Question

Prove that the equation of the director circle to the parabola \[{{y}^{2}}=4ax\] is x + a = 0.

Answer 1

Hint: The director circle of a parabola is the directrix of the curve. First draw  the point of intersection of the tangent to the parabola whose equation is \[{{y}^{2}}=4ax\]. Consider the end points of the focal part on the parabola as \[P\left( a{{t}^{2}},2at \right)\] and \[{{P}^{'}}\left( at_{1}^{2},2a{{t}_{1}} \right)\]. Start with differentiating the equation of parabola. 

Complete step-by-step answer:

We know that the equation of parabola is \[{{y}^{2}}=4ax.....\left( i \right)\]

The figure of the parabola given below illustrates the focus, directrix, axis and vertex of the parabola.

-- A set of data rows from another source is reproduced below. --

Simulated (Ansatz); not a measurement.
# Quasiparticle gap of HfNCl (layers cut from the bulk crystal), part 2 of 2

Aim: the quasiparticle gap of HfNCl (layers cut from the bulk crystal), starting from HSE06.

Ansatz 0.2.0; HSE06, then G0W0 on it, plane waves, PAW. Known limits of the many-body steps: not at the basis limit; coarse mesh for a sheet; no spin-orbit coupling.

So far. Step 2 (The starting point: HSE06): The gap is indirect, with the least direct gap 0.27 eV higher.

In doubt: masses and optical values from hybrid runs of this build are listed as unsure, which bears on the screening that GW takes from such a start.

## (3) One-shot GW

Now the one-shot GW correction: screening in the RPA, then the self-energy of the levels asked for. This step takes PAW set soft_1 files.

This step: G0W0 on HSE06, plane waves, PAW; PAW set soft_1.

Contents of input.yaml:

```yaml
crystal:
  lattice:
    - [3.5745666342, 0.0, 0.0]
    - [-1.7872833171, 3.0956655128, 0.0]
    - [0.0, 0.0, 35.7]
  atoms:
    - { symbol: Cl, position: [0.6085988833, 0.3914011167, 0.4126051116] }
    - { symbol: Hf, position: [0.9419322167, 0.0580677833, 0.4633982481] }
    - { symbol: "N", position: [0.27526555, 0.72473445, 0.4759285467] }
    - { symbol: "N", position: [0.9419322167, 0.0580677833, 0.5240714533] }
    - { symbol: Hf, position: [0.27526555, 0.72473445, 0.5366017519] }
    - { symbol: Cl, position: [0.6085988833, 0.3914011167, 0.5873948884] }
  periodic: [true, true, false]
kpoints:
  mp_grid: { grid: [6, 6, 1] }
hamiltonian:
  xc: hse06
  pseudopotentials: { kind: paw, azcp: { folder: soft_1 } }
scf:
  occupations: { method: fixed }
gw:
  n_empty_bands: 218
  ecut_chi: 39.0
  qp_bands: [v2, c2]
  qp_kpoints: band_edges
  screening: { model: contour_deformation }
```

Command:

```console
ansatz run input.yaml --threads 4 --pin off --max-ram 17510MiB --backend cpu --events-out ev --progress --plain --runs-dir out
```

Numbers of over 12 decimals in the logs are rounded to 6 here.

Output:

We know that the tangents at the extremities of any focal chord intersect at right angles on the directrix. Let us take the end points of the focal part on the parabola as \[P\left( a{{t}^{2}},2at \right)\] and \[{{P}^{'}}\left( at_{1}^{2},2a{{t}_{1}} \right)\].

To find the equation of tangent to parabola at a given point, we need to differentiate the equation of parabola,

\[{{y}^{2}}=4ax\]

Differentiating both sides,

$ 2y=4a $

$  \dfrac{dy}{dx}=\dfrac{2a}{y} $

Therefore, the slope of a tangent at a given point \[\left( {{x}_{1}},{{y}_{1}} \right)\] on the parabola is:

\[{{m}_{t}}={{\left[ \dfrac{dy}{dx} \right]}_{\left( {{x}_{1}},{{y}_{1}}\right)}}=\dfrac{2a}{{{y}_{1}}}\]

Equation of line passing through \[\left( {{x}_{1}},{{y}_{1}} \right)\] having slope m by point – slope form

\[\Rightarrow y-{{y}_{1}}=m\left( x-{{x}_{1}} \right)\]

Therefore, equation of tangent

\[y-{{y}_{1}}={{m}_{t}}\left( x-{{x}_{1}} \right)\]

\[y-{{y}_{1}}=\dfrac{2a}{{{y}_{1}}}\left( x-{{x}_{1}} \right)\]

\[{{y}_{1}}\left( y-{{y}_{1}} \right)=2ax-2a{{x}_{1}}\]

\[{{y}_{1}}y-y_{1}^{2}=2ax-2a{{x}_{1}}\]

\[{{y}_{1}}y-4a{{x}_{1}}=2ax-2a{{x}_{1}}\]

\[\Rightarrow {{y}_{1}}y=2ax+2a{{x}_{1}}\]

\[\therefore y{{y}_{1}}=2a\left( x+{{x}_{1}} \right)\]

At point \[P\left( at_{1}^{2},2at \right)\], the equation of tangent is

\[\Rightarrow ty=x+a{{t}^{2}}.....\left( ii \right)\]

At point \[{{P}^{'}}\left( at_{1}^{2},2a{{t}_{1}} \right)\], the equation of tangent is

\[\Rightarrow {{t}_{1}}y=x+at_{1}^{2}.....\left( iii \right)\]

Therefore, the slope \[t{{t}_{1}}=-1\]

Now, let three tangents intersect at a point \[\left( h,k \right)\].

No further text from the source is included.